While the long-awaited rematch between Thorfinn and Thorkell is everything it should be, and doesn’t disappoint, it doesn’t take up the whole episode by any stretch, and it doesn’t impress because of the blows exchanged, but because of the words. It doesn’t take up the whole episode because more than half of the episode takes place at the site of the crashed sled Finn abandoned to rescue the man he means to kill himself. And that’s not a bad thing at all.

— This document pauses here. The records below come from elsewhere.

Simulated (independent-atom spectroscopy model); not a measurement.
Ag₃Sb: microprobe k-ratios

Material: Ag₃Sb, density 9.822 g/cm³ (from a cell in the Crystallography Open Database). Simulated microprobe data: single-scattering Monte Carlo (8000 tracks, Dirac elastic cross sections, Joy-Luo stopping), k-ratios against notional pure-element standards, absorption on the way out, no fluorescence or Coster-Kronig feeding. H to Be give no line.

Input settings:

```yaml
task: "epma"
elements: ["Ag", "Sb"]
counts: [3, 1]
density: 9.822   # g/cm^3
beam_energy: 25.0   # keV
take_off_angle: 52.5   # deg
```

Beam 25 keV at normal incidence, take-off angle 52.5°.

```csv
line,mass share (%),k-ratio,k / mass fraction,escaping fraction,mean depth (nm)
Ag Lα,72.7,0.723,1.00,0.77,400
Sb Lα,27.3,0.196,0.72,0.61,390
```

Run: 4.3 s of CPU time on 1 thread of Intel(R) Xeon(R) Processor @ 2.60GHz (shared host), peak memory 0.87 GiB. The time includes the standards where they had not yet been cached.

When we return to Prince Canute, he can hear Bjorn’s mushroom-enhanced savagery, doesn’t want to open his eyes, and strays into a dream. There, Ragnar says goodbye, but also asks forgiveness for his crime of raising him like a son, and not a jarl. Thors tried to raise Thorfinn as a son and not a warrior, and we see how that turned out. When he awakes, Canute laments to the priest that with Ragnar dead no one in the world loves him.
Then the priest procedes to explode Canute’s brain by telling him what Ragnar showed him wasn’t really love. True love, by the priest’s admittedly extreme standards, is the corpse of a dead raider, whose remains will never steal or kill, but will nourish the animals and the Earth. Ragnar’s love, and the love of any father for his son, is simply discrimination—assigning an artificial hierarchy to what should or shouldn’t be protected.
When Eve bit the apple, man attained knowledge in exchange for expulsion from paradise, but what they lost when they were expelled is something they’ll never know and never attain again. With that loss comes questions—what is love, what is death, what is the purpose of life—that will never be answered.
Mirroring this philosophical exchange between Canute and the priest—and in some ways reinforcing its points—is the duel between Thorfinn and Thorkell, in which the hulking giant is able to best throw his opponent off balance not with the swing of an axe, but with a question that came to him while thinking about Thors, the one man stronger than him: what does it mean to be a true warrior?
Thorfinn can’t help but remember his father’s words: the ultimate warrior need not even hold a sword. It was an ideal he tried and failed to attain, and rather than paving a path for his son to follow, only inspired rage and a thirst for revenge. Thorfinn ultimately dodges the question like he dodges Thorkell’s strikes. Failing to dodge even one of those strikes could prove fatally punishing to his body but contemplating his question means having to reckon with the fact that all these years have been pointless.
Ultimately, what makes the moving back-and-forth between the fight and the talk work so well is that it puts the needlessness and pointlessness of Thorfinn’s actions into perspective. He needs to hear some of the things being said between Canute and the Priest. However the fight turns out—and getting thrown a hundred feet in the air and coming down hard isn’t going to help his cause—Thorfinn will still be hopelessly lost.
With Bjorn growing more and more mindlessly violent and running out of enemies to slay, Canute comes to a revelation: stop fighting needless battles when the Paradise of old will never be attained. Instead, he aims to create a new paradise on Earth, something that he as a member of a royal family can actually do. When Bjorn sidles up to him, Canute manages to disarm him with a look he’s never sported before…the look of someone from whom the fog has finally lifted.
Canute tells Bjorn and the last man standing to stop fighting. He’s going to chase down the horses, and orders the priest—named Williband—to tend to Bjorn’s wounds, and for the other man to help him. This is no time to fight or die. He asks the two to become his vassals, and he will do what, on Earth, he believes only a king can: give meaning to their battles, their lives, and their deaths.
Assuming Thorfinn survives his fight with Thorkell, will Canute be able to give him those things—and will Thorfinn be able to accept them? He has only six more episodes to work with.